French Prime Minister Jean-Pierre Raffarin appeared to appease China's dissatisfaction over the pending reintroduction of import quotas on its exports to the European Union, saying Beijing was taking unilateral actions to limit its exports.
"I have the deep feeling that China is a responsible actor in the world economy," Raffarin told a group of French and Chinese enterprise heads in Shanghai on Saturday.
"During my visit, my Chinese interlocutors have been very attentive and conscientious of what is at stake ... I noticed their sense of responsibility. They are measuring the consequences that China's growth is having on the whole world."
"When the speed of growth is too rapid from one year to another, the good response is to set limitations on yourself, this is what the European Union has proposed."
Raffarin, on the final day of a three day visit here, was speaking ahead of an EU executive commission investigation to be launched next week into some Chinese textile imports.
The move will mark the start of a path that could lead to limits on China's multi-billion dollar textile export industry, which has surged since the end of a global quota system at the beginning of the year.
Investigations in the United States could also lead to renewed import quotas on Chinese textiles.
Beijing has angrily warned that its relations with the EU could suffer if Brussels goes ahead with limits, while the EU's textile trade, backed by producer countries such as France and Italy, has been lobbying hard for immediate action.
The EU should first proceed from "an objective observation of the situation, when analysing the export statistics," Raffarin said, and they should also take into account divergences between European statistics and those of China.
"Once the objective observations are made, we can look into the logical co-responsibility of all countries. This is what has been proposed by the commission and which appears to me to come from a good sensibility of our open partnership (with China)," he said.
Late Friday, EU trade commissioner Peter Mandelson said that a heavy-handed approach to the trade dispute was unlikely to go down well with the Chinese authorities although Beijing might be receptive to encouragement to restrain its exports voluntarily.
"I don't think (China) can be arm twisted into taking any action nor do I expect it to respond to such arm twisting," he said.
"But informal consultations, cooperation, self-restraint, voluntary measures are entirely different and are a matter for the Chinese authorities," he added.
Said French minister of foreign trade Francois Loos: "In any case, we are happy that China has already taken by itself 10 measures to better adapt itself to the situation." This included an export tax.

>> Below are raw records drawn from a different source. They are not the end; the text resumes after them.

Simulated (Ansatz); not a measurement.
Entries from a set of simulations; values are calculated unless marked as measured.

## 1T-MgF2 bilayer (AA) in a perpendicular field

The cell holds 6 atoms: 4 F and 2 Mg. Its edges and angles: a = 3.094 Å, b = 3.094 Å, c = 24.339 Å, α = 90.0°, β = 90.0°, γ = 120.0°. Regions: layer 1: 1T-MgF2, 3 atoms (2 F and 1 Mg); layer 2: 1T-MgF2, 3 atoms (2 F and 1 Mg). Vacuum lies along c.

According to Loos, who is also in Shanghai, there are some 200,000 textile workers in France, 2.5 million in Europe, 7.5 million in the Euro-Mediterranean region and some 20 to 30 million in China.
"We have an industrial solidarity with the entire Euro-Mediterranean region in this domain," Loos said, in reference to the strong anxiety among many countries in the region over the ability of strong Chinese exports to disrupt their manufacturing sectors.